The quotation from Espinas, however, offers a better clue. Among higher animals, the herd and family are not supplements of one another, but antitheses. Espinas demonstrates very nicely, how the jealousy of the males loosens or temporarily dissolves every herd during mating time. "Where the family is closely organized, herds are formed only in exceptional cases. But wherever free sexual intercourse or polygamy are existing, the herd appears almost spontaneously.… In order that a herd may form, family ties must be loosened and the individual be free. For this reason we so rarely find organized herds among birds.… Among mammals, however, we find groups organized after a fashion, just because here the individual is not merged in the family.… The rising sense of cohesion in a herd cannot, therefore, have a greater enemy than the consciousness of family ties. Let us not shrink from pronouncing it: the development of a higher form of society than the family can be due only to the fact that it admitted families which had undergone a thorough change. This does not exclude the possibility that these same families were thus enabled to reorganize later on under infinitely more favorable circumstances."[1]

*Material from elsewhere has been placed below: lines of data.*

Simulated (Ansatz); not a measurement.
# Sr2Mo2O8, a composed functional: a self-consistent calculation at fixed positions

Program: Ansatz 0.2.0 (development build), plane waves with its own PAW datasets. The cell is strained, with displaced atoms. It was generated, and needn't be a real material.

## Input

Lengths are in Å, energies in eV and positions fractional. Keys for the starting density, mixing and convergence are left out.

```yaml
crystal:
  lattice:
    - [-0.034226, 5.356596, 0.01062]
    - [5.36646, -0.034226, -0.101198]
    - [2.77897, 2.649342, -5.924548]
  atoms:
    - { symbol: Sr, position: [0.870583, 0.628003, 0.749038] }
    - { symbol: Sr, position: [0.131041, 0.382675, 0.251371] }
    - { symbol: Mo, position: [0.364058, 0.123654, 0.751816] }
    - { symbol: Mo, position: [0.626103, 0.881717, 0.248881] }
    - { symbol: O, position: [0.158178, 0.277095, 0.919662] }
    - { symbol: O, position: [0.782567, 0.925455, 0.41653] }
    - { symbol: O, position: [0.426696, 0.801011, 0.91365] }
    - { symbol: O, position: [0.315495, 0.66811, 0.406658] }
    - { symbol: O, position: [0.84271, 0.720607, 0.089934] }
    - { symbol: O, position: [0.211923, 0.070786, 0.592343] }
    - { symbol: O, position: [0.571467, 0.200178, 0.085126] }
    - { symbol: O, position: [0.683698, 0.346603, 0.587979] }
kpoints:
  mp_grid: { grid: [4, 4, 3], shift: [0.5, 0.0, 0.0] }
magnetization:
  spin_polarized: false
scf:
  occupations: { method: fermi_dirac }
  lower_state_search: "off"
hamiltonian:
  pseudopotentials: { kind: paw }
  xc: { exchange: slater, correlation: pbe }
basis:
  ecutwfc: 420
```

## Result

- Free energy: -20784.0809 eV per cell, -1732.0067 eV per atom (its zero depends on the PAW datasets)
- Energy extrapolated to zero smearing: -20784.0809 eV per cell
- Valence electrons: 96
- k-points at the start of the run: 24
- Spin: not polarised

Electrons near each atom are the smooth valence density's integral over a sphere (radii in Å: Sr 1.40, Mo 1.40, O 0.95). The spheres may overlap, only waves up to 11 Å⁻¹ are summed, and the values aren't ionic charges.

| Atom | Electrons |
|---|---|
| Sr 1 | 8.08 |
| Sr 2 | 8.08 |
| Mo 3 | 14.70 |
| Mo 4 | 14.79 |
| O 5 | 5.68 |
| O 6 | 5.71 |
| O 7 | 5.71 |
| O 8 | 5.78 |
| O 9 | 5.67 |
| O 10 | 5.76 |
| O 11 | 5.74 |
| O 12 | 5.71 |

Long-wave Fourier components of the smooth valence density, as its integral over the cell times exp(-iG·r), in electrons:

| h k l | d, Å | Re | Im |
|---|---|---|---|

It becomes apparent from this, that animal societies may indeed have a certain value in drawing conclusions in regard to human life—but only negatively. The higher vertebrate knows, so far as we may ascertain, only two forms of the family: polygamy or pairs. In both of them there is only one grown male, only one husband. The jealousy of the male, at the same time tie and limit of the family, creates an opposition between the animal family and the herd. The latter, a higher social form, is here rendered impossible, there loosened or dissolved during mating time, and at

  1. Espinas, 1. c, quoted by Giraud-Teulon, Origines du mariage et de la famille, 1884, p. 518-20.